Transocean (RIG), one of the three companies involved in the Gulf oil disaster, is revealing itself as the stereotype of corporate evil. First came reports that the company pressured exhausted and traumatized rig evacuees into signing statements asserting the evacuees hadn't seen anything and hadn't been hurt. Transocean denies pressuring the employees into signing the statements, but they speak for themselves.

Next, Transocean goes on the lawsuit offensive, allegedly gaming the legal system to slow things down and gain control of all the pending litigation. Those strategic advantages are apparently what's behind Transocean's effort to use a 1851 statute to limit its liability to the salvage value of its rig, a mere $26.7 million, according to the Wall Street Journal Law Blog.

Bloomberg adds that the move is also an attempt to strengthen Transocean's settlement position. While the liability limitation reportedly won't stick, the strategic advantages result simply by starting the ancient process. Finally, Transocean hires its first set of lobbyists to try to get Congress on its side.

Corporate Charm Offensive vs. Doing the Right Thing

Both Wal-Mart (WMT) and Goldman Sachs (GS) have recently garnered headlines for do-gooding that I suppose is meant to persuade us to forget the reasons people think poorly of the companies. Wal-Mart, which as been sued for or settled virtually every type of not-paying-workers properly claim, announced it would donate $2 billion in cash and food to help fight hunger over the next five years.

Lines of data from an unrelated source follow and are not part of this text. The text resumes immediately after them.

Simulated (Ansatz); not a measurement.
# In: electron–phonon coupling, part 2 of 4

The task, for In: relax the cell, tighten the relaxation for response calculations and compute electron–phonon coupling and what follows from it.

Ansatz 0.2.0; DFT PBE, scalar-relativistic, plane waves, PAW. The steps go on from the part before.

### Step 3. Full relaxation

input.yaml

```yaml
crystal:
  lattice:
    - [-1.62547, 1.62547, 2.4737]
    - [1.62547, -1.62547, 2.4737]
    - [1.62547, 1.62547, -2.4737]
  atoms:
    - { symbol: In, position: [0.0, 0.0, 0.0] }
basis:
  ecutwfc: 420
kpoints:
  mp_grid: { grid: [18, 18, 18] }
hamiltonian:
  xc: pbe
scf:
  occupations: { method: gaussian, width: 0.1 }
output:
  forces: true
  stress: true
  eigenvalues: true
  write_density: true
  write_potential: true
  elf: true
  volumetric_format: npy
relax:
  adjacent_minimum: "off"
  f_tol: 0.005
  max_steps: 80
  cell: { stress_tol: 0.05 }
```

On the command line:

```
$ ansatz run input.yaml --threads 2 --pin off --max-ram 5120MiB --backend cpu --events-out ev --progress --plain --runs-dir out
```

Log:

While the donation's laudable and sorely needed, I wonder if Wal-Mart could have a bigger impact on hunger in America simply by paying living wages to its 2.1 million employees, not forcing anyone to work off the clock, paying back wages when due, paying and promoting women equally with men -- all charges either pending or settled by the retailer already. Doing the right thing in these situations would run a lot more than $2 billion over five years.

Goldman Sachs's image-burnishing attempt is an effort to save a Chicago bank that lends to poor people. Shore Bank is facing seizure by the Federal Deposit Insurance Corporation if it doesn't come up with $125 million. Goldman has committed $20 million and is working the phones to raise the rest.

Again, a good thing on its own terms. But if Goldman and those in its rolodex hadn't done so much damage to the financial system in the first place, Shore Bank probably wouldn't have needed the bailout. Big bailed-out banks bailing out a little one -- a new version of trickle-down economics?

Courtroom Cameras

Many, including judges like the Ninth Circuit's Alex Kozinski, famously push to allow cameras in the courtroom. The most recent high-profile camera rejection came in California's Proposition 8 gay marriage case. Advocates for gay marriage, believing that watching the testimony would powerfully humanize gay people and the marriage-equality cause, have been doing reenactments from the transcripts. The Wall Street Journal reports that a new reenactment campaign has started, complete with professional actors like Marissa Tomei (of My Cousin Vinnie fame). The new series is only focusing on the dramatic parts from the trial and is hoping to trigger a guerrilla theater movement, with people across the country filming their own reenactments and putting them up on YouTube.

On a different courtroom-camera note, the original Law & Order may be ending after this season (its 20th), reports The New York Times. If the cancellation does happen, the TV show will be tied with Gunsmoke as the longest-running network prime-time series. Its two spin-offs will reportedly be unaffected if the original is canceled.

And in the Business of Law...


The ABA Journal reports that a Texas attorney allegedly fired five rounds at a census worker who wasn't hightailing it off her property fast enough. She's facing assault with a deadly weapon charges. Luckily for the census worker, the bullets all missed.

ABA Journal also brings the story that two lawyers were among 17 people charged in a $3 million mortgage "rescue" fraud. The lawyers and co-conspirators were contacted by homeowners desperate to save their homes and responded by stripping $3 million in equity from the properties. Stories like that support the worst lawyers-as-parasites jokes.

The Am Law Litigation Daily reports that Sullivan & Cromwell is legendary for having "cryptic billing practices" but now faces public exposure of its billing rates and time sheets. S&C won a motion seeking sanctions on opposing counsel, and the judge asked S&C to submit its fees for reimbursement. Am Law Litigation Daily promises to report what the request contains.